33 It is well established that there are two pillars of natural justice, the rule against bias and the fair hearing rule: Soh Beng Tee & Co Pte Ltd v Fairmount Development Pte Ltd [2007] 3 SLR(R) 86 at [43]. Bias includes actual bias and apparent bias. An award may also be set aside on the ground of apparent bias pursuant to Art 34(2)(a)(iv) of the Model Law: PT Central Investindo v Franciscus Wongso and others and another matter [2014] 4 SLR 978 at [133] to [134].
34 At a case conference on 28 October 2024, the Claimants confirmed that they were relying only on the ground of apparent bias.
35 The Claimants’ case was that the following circumstances gave rise to a reasonable suspicion of bias on the part of the Arbitrator:
(a) The Arbitrator’s conduct in making the Security Orders and rejecting the request to set aside the same.
(b) The Arbitrator’s prejudgment.
The law
36 In BOI v BOJ, [2018] 2 SLR 1156 (“BOI”), the Court of Appeal set out the principles applicable to apparent bias as follows (at [103]):
(a) The applicable test is whether there are circumstances that would give rise to a reasonable suspicion or apprehension of bias in the fair-minded and informed observer.
(b) The test is an objective test.
(c) A reasonable suspicion or apprehension arises when the observer would think, from the relevant circumstances, that bias is possible. It cannot be a fanciful belief, and the reasons for the suspicion must be capable of articulation by reference to the evidence presented.
(d) The court must be mindful not to supplant the observer’s perspective by assuming knowledge outside the ken of reasonably and well-informed members of the public. The observer would be appraised of all relevant facts that are capable of being known by members of the public generally. The observer would also be fair-minded; he would be neither complacent nor unduly sensitive and suspicious. He would not jump to hasty conclusions of bias based on isolated episodes of temper or remarks taken out of context.
(e) In line with (d) above, the relevant circumstances which the court may take into account would be limited to what is available to an observer witnessing the proceedings.

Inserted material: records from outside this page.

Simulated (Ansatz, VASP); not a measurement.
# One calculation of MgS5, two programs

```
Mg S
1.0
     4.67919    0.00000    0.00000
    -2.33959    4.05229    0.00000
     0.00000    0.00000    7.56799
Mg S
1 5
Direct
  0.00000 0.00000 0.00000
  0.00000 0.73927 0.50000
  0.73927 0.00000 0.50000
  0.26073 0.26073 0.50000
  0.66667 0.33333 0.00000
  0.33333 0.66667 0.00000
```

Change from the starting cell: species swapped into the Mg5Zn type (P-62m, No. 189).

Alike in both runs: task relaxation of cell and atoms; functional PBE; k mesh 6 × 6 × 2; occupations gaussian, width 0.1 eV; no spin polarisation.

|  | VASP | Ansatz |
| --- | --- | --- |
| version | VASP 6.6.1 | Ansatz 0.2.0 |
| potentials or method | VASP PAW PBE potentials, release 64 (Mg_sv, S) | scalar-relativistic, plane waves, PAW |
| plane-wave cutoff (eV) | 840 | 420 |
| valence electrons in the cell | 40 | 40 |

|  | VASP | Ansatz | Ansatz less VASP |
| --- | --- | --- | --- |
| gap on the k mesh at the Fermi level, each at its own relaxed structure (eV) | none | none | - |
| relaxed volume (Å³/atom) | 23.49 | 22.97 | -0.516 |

37 In BOI, the Court of Appeal confirmed that prejudgment is a form of apparent bias (at [108]) and held (at [109]):
To establish prejudgment amounting to apparent bias, therefore, it must be established that the fair-minded, informed and reasonable observer would, after considering the facts and circumstances available before him, suspect or apprehend that the decision-maker had reached a final and conclusive decision before being made aware of all relevant evidence and arguments which the parties wish to put before him or her, such that he or she approaches the matter at hand with a closed mind.
The Arbitrator’s conduct in making the Security Orders and rejecting the request to set aside the same
38 The Claimants submitted as follows:
(a) In making the Security Orders, the Arbitrator acted in excess of jurisdiction by treating the requirements for establishing security for claim and security for costs as identical even though neither the Defendant nor the Claimants put forward such a position.
(b) The Arbitrator acted in excess of jurisdiction when he took into account the first Claimant’s financial difficulties when deciding on the application for security for claim.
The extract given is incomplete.